Our recent data breach involved the theft of certain payment card information and customer email addresses through unauthorized access to our network. As a result of the breach, we are facing at least 44 civil lawsuits filed in the U.S. and Canada, and other claims may be asserted on behalf of customers, payment card brands, payment card issuing banks, shareholders, or others seeking damages or other related relief, allegedly arising out of the data breach. We are also facing investigations by a number of state and federal agencies. These claims and investigations may adversely affect how we operate our business, divert the attention of management from the operation of the business and result in additional costs and fines. In addition, the governmental agencies investigating the data breach may seek to impose injunctive relief, which could materially increase our data security costs, adversely impact how we operate our systems and collect and use customer information, and put us at a competitive disadvantage with other retailers.
Our investigation of the data breach is ongoing, and we are still in the process of assessing the financial and other impacts of the breach. It is possible that we will identify additional information that was accessed or stolen, or other unforeseen developments related to the data breach could occur, which could have a further adverse impact on our operations, financial results and reputation.
If our efforts to maintain the privacy and security of customer, associate, supplier or Company information are not successful, we could incur substantial additional costs, and become subject to further litigation, enforcement actions, and reputational damage.
Our business, like that of most retailers, involves the receipt, storage and transmission of customers' personal information, consumer preferences and payment card information, as well as confidential information about our associates, our suppliers and our Company. Our information systems are vulnerable to an increasing threat of continually evolving cybersecurity risks. Unauthorized parties may attempt to gain access to our systems or information through fraud or other means of deceiving our associates or third party service providers. Hardware, software or applications we develop or obtain from third parties may contain defects in design or manufacture or other problems that could unexpectedly compromise information security. The methods used to obtain unauthorized access, disable or degrade service, or sabotage systems are also constantly changing and evolving, and may be difficult to anticipate or detect for long periods of time. We have implemented and regularly review and update processes and procedures to protect against unauthorized access to or use of secured data and to prevent data loss. However, the ever-evolving threats mean we must continually evaluate and adapt our systems and processes, and there is no guarantee that they will be adequate to safeguard against all data security breaches or misuses of data. Any future significant compromise or breach of our data security, whether external or internal, or misuse of customer, associate, supplier or Company data, could result in additional significant costs, lost sales, fines and lawsuits, and damage to our reputation. In addition, as the regulatory environment related to information security, data collection and use, and privacy becomes increasingly rigorous, with new and constantly changing requirements applicable to our business, compliance with those requirements could also result in additional costs.

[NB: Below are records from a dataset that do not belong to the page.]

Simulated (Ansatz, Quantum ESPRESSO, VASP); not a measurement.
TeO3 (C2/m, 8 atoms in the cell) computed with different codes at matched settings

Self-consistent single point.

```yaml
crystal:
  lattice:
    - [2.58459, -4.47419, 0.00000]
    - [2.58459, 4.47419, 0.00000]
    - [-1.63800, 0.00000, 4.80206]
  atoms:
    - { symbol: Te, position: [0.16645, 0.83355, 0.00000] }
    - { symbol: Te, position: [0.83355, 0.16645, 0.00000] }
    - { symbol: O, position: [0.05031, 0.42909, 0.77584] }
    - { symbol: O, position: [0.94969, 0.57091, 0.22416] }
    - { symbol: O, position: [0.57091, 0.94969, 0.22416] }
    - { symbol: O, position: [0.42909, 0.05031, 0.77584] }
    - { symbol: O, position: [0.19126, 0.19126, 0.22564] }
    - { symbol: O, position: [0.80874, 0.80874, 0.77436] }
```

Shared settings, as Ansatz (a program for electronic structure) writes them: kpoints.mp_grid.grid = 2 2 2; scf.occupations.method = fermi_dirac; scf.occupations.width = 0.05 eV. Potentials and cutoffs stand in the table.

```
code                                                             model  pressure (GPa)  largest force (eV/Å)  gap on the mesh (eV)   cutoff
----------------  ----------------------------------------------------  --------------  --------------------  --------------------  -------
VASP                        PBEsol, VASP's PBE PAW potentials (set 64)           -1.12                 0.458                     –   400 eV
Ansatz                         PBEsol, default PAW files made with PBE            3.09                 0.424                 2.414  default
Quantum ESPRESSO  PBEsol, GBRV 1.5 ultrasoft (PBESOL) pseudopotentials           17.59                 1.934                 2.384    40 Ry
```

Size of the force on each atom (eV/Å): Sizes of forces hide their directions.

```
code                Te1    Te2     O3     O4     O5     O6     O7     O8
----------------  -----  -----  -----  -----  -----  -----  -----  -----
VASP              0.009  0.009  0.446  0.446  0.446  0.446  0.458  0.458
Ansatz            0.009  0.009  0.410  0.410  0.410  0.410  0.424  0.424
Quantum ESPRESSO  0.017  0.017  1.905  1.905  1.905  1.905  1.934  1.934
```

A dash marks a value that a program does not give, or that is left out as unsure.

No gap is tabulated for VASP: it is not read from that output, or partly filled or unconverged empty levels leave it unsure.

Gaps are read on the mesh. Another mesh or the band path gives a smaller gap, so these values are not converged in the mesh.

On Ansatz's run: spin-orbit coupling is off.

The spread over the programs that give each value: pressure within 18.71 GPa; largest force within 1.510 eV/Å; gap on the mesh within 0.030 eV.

We are subject to payment-related risks that could increase our operating costs, expose us to fraud or theft, subject us to potential liability and potentially disrupt our business.
We accept payments using a variety of methods, including cash, checks, credit and debit cards, PayPal, our private label credit cards and installment loan program, and gift cards, and we may offer new payment options over time. Acceptance of these payment options subjects us to rules, regulations, contractual obligations and compliance requirements, including payment network rules and operating guidelines, data security standards and certification requirements, and rules governing electronic funds transfers. These requirements may change over time or be reinterpreted, making compliance more difficult or costly. For certain payment methods, including credit and debit cards, we pay interchange and other fees, which may increase over time and raise our operating costs. We rely on third parties to provide payment processing services, including the processing of credit cards, debit cards, and other forms of electronic payment. If these companies become unable to provide these services to us, or if their systems are compromised, it could potentially disrupt our business. The payment methods that we offer also subject us to potential fraud and theft by criminals, who are becoming increasingly more sophisticated, seeking to obtain unauthorized access to or exploit weaknesses that may exist in the payment systems, as reflected in our recent data breach. If we fail to comply with applicable rules or requirements for the payment methods we accept, or if payment-related data is compromised due to a breach or misuse of data, we may be liable for costs incurred by payment card issuing banks and other third parties or subject to fines and higher transaction fees, or our ability to accept or facilitate certain types of payments may be impaired. In addition, our customers could lose confidence in certain payment types, which may result in a shift to other payment types or potential changes to our payment systems that may result in higher costs. As a result, our business and operating results could be adversely affected.
A failure of a key information technology system or process could adversely affect our business.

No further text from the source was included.